Pickwick Papers

I’m in the midst of reading Charles Dickens’s Pickwick Papers. For years, I couldn’t stand Dickens’s wordiness — he makes it all too obvious that he got paid by the word — and I refused to even try to read his books. But there’s no real plot in Pickwick Papers, which means I don’t have to suffer through a hundred pages to find out how and if a character dies. And the wordiness of Pickwick Papers is devoted to anecdote, not to unbearably long descriptions of, say, the road from London to Paris. In short, unlike some of Dickens’s other books, Pickwick Papers doesn’t drag.

Not only that, but this is precisely the kind of book that I believe would make a good blog: memorable characters having episodic adventures, adventures which appear in a serialized format. I’ve seen something like this trying to emerge in a few of the more adventurous blogs, but so far bloggers seem to think that blogging can only be non-fiction; or perhaps more to the point, no one with Dickens’s immense talent is yet writing a blog.

Yet why not? Why wouldn’t a modern-day Dickens write a blog instead of a print-based book? It is worth considering that technology allowed Dickens to write the way he did. Technical advances leading to cheaper printing and binding, and a more efficient distribution system, led to the serialized writing at which Dickens excelled. Perhaps in time the World Wide Web will produce its own literary geniuses to equal Dickens; though it seems to me that we have a long way to go.

In the mean time, I’m reading Pickwick Papers. While I’m reading it I’m not reading much of anything on the Web. Dickens’s book scratches whatever itch of mine was getting scratched by reading blogs.

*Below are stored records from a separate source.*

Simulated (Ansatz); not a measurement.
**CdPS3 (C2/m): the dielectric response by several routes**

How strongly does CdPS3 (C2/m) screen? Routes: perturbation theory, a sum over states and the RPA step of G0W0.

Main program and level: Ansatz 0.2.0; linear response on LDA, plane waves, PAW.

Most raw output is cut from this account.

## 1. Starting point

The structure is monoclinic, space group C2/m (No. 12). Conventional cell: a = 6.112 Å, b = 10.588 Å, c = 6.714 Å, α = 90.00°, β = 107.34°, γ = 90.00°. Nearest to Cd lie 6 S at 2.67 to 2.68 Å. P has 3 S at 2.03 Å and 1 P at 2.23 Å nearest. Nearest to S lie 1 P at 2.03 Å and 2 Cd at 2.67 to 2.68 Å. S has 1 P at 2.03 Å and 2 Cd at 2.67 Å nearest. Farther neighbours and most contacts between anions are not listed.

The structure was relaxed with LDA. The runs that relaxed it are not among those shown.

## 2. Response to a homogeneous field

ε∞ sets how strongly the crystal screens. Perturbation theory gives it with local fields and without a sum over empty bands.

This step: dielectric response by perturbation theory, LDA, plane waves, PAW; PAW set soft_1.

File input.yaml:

2 thoughts on “Pickwick Papers

  1. Administrator

    Kim — I used to love “Waiter Rant.” But after a while I found it was too narrowly focused, and I found the regular characters just weren’t going anywhere, so I eventually stopped reading it. Since “Waiter Rant” is one of the better blogs, it seems to me that blogging (and bloggers) have a way to go before reaching Dickens’s level.